Canterbury people may one day thank the Christchurch planners whose incompetence has probably eliminated its CBD, at least as CBDs are known and loved by planners. John McCrone in the Press describes without the common sneers, the dispersion of commercial and residential development, built around excellent roads. It may mean Christchurch gains New Zealand’s nearest equivalent to the growth and energy of Houston, Texas.
Houston is hated by the elites, but it is where people choose to live. That city alone is now building more residences than the whole of highly regulated California.
The hopeless dithering of planners, and their inability to empathise with people who have to make a return on capital could mean that Christchurch and Canterbury people are not saddled with a real CBD which the planners then warp everything else to serve, such as white elephant commuter trains and other ‘spines’.
So the region will be freer to react to the enormous changes coming from driverless transport. Their built pattern will not involve the forced concentrations so beloved of those who need to see heads nodding all in unison, on trains and buses.
There’s another reason to think that the disaster inflicted on Canterbury by paralysing planning is short term. Unlike monolithic Auckland, Christchurch has had the safety valve of competing small local authorities whose decision-makers respect their customers. So business has been able to escape the costs and paralysis.
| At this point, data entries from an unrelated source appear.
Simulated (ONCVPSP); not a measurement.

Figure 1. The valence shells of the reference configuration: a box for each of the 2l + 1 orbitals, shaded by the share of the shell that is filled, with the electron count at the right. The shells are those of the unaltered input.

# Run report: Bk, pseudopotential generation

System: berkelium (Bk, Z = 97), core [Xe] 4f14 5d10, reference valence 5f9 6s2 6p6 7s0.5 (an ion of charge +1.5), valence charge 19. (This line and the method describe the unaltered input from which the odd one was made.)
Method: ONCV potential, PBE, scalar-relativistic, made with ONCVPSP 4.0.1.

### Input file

I’m looking forward to the time, not too far away, when our urban rail corridors compete with the Otago Rail Trail. We’ll love to cycle on them, for commuting, but also for fun, because the safety, speed, efficience and cheapness of self driving personal transport will have made them redundant.
And country pubs will revive, as drunk driving becomes a quaint historical concern. When our cars can drive us home better than we can sober, the country pub and garden bar will recover their proper places in the sun.
Disclosure – I bus and cycle and walk to work, and have never had a work car-park in 40 years. But that does not mean I won’t share the joy of seeing the silencing of the little despots who keep trying to coerce us all into public transport.